The Key to Managing Life’s Uncertainty
Many are anxious and fearful as they watch the news today. Stories of bombings and mass murder, as well as the moral, economic, and spiritual decline of the United States, combine to create a mood of foreboding and uncertainty. Of course, this news should be disturbing as it reveals the hardships and heartaches many live with each day.
However, as Christians we can have an alternative perspective. You see, God is at work, even in the chaos, and is building His kingdom. The direction of our society should not shake the foundation of our life because our life is built on a rock that will never be shaken. This is why Christians throughout the centuries, and those who are persecuted today, can live a life of joy, purpose, and significance.
But how can we go about doing that? Learning more about God and the Bible is vital, but in many cases Christians who attend church, even casually, know a lot of information about God. They just haven’t integrated their head knowledge into everyday life. “I know God is sovereign, but so what? How does this make a difference in how I live my life day by day?”
We all come “into the faith” with a unique history formed by our upbringing, the culture, society, and church traditions. An institutional faith is one that comes from the religious group we grew up with, which may include parents, or the group we joined after accepting Jesus Christ as our Savior. It is how we start our spiritual journey and relationship with Christ. This faith is often mixed with the denominational and cultural preferences of the group that we join after our conversion experience.

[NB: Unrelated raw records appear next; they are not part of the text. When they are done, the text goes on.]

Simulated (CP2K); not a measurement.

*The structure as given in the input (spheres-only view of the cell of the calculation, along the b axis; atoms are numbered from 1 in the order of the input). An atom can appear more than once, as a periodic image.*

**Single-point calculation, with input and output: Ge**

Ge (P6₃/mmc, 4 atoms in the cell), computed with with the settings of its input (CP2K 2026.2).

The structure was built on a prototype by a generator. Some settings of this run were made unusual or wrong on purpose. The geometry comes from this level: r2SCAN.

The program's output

Think through the typical spiritual experience of a new Christian. They come to know Christ as their Savior through a life-transforming process which the Bible calls being “born again.” They meet a real Savior and start a real relationship with Him.
Next, they begin to attend church, Bible study, Sunday School, small group, or whatever the method the church they attend uses to promote Christian fellowship and impart knowledge about God, the Bible, and how to walk the Christian life. Part of this church experience and spiritual teaching includes denominational distinctions, church traditions (“this is how we do things here”), and cultural adaptations of Christianity. Think of how church services look based on the ethnicity of the majority group or pastor, the geographic location of the church, etc. This isn’t to say there is something wrong with this discipleship model. It is needed, especially for the new believer. The weakness is that this is where most Christian faith ends.
Post-conversion education needs to begin with imparting information, but it must move beyond this if a relationship with God will be fully developed. There must be an intentional process put into place that allows truth to be lived, of being in relation to God and others.
“Instead of doctrine, creeds, or traditions being the repository of truth themselves, they become a guide or channel through which faith is practiced and owned.”
Although this intentional process can occur through different approaches, one that I’ve found works well is the process found in The Seven Most Important Questions You’ll Ever Answer by Daniel Henderson. The first question that is addressed is, “Who is God?” Psalm 9:10 states, “Those who know your name trust in you, for you, O Lord, do not abandon those who search for you.” Did you notice the phrase, “those who know your name“? This knowledge is not only head knowledge but is also based on how you experience God in daily life.
Hannah Whitall Smith beautifully illustrates this concept in her book, The God of All Comfort. She writes, “We are, let us suppose, overwhelmed with cares and anxieties. It often happens in this world. To comfort us in these circumstances the Lord assures us that we need not be anxious about anything, but may commit all our cares to Him, for He cares for us. And yet how few people are really comforted by it? And why is this? Simply because they do not believe it. They are looking for an inward feeling that His words are true before they will believe them.”
One way to develop this type of belief is by looking for how God has helped you in the past. Consider the many names of God associated with the name Jehovah. Names such as:
- Jireh = Provider
- Rapha = Healer
- Nissi = Banner
- Rohi = Shepherd
- Shalom = Peace
- Tsidkenu = Righteousness
Each of these names illustrate a different facet of God’s character and how He revealed Himself in Scripture. And He is still doing so today for you and me.
Exercises for Making it Real
Here are some practical ideas to help you begin personalizing your faith, and moving from head knowledge to heart knowledge. First, look back over the timeline of your life. Where did God clearly intersect with you and what did God reveal about His character? Write out the situation. Next, ponder what God taught you in that situation. What character quality, attribute, or name of God did you experience? As you create your list, begin your prayer time based on exalting God for these names. This creates an environment of promise-centered prayer vs. problem-centered prayer.
A second personalizing exercise suggested by Daniel in the Seven Questions book is to create two columns and list the “great moments” where God showed up in your life on one side and the struggles you deal with regularly on the other side. After you have several things listed in each column, look for ways to connect what God revealed about Himself in your great moments to the daily struggles. For example, if God provided supernaturally for a past need in your life, and you are daily struggling with your source of provision, than connect the name Jehovah-Jireh to this struggle.
Doing these exercises will create opportunities to really know God and grow your faith. It also creates opportunities to experience joy and peace in your life no matter the circumstance. You will be able to truly “count it all joy when you fall into various trials,” because these will be opportunities to grow in trust and knowledge of God.
If you have any comments or feedback I’d love to hear from you. The focus of my coaching is to help Christians live a life of purpose, passion, and significance. Please email me and let me know if this has helped you so we can rejoice together!
Copyright © 2013 Michael Pfau. All rights reserved.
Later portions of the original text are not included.